Veteran concert promoter Chuck Landis, who launched his career 41 years ago with a small nightclub that featured singers Frankie Lane and Kay Starr, and more recently had a role in founding two of Los Angeles' best-known rock clubs, died early Sunday in his Canoga Park home, a family spokesman said. He was 68.
A burly, gruff man who had consistently survived in the hotly competitive nightclub wars of Los Angeles, Landis died of undetermined causes, the spokesman said.
Landis is best known as a co-founder of the Roxy, a West Hollywood rock club, in the early 1970s, and, in 1980, for starting the Country Club in Reseda, which offers rock concerts and boxing matches. He also owned several San Fernando Valley restaurants.
Justin Pierce, a friend and former public relations consultant for Landis, said Landis thrived while competitors went out of business, because he "had very good instincts and was very shrewd. He also was a great guy and he was always straight with you."
Landis moved to Los Angeles in 1945 from his native Minneapolis and opened a small room, the Morocco, on Vine Street in Hollywood, hoping to capitalize on post-World War II prosperity. The nightclub was a success, and over the next decade, Landis opened several others, including the Crescendo and the Interlude in West Hollywood.
In the 1950s, he converted an old Sunset Strip supermarket into the Largo, which he billed as the nation's "class" burlesque house. When public interest in burlesque waned, Landis accepted an offer from recording executive Lou Adler and Whisky owner Elmer Valentine to change the club's name to the Roxy and to offer rock concerts.
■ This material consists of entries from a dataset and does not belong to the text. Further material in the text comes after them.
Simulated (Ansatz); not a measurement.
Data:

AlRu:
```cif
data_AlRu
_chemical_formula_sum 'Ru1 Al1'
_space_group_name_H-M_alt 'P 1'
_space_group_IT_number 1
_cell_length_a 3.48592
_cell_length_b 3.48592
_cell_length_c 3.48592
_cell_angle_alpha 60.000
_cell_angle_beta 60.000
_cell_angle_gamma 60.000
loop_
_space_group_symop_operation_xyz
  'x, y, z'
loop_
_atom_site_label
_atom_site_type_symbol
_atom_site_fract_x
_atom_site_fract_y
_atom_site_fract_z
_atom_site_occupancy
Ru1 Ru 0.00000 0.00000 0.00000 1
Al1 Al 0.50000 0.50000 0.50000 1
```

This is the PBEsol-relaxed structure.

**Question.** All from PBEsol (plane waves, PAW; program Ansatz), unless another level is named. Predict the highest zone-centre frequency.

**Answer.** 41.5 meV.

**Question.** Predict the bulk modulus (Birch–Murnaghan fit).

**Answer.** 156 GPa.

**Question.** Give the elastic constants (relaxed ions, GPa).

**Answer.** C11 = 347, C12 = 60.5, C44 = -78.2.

In 1980, Landis launched the Country Club as the city's premier country and western concert hall. But when country entertainers proved unable to consistently fill the 1,000-seat auditorium, Landis quickly switched to rock concerts.
Landis is survived by his wife Elaine, four sons and three grandchildren.
Funeral services will be at 11 a.m. Tuesday at Hillside Memorial Park in Los Angeles.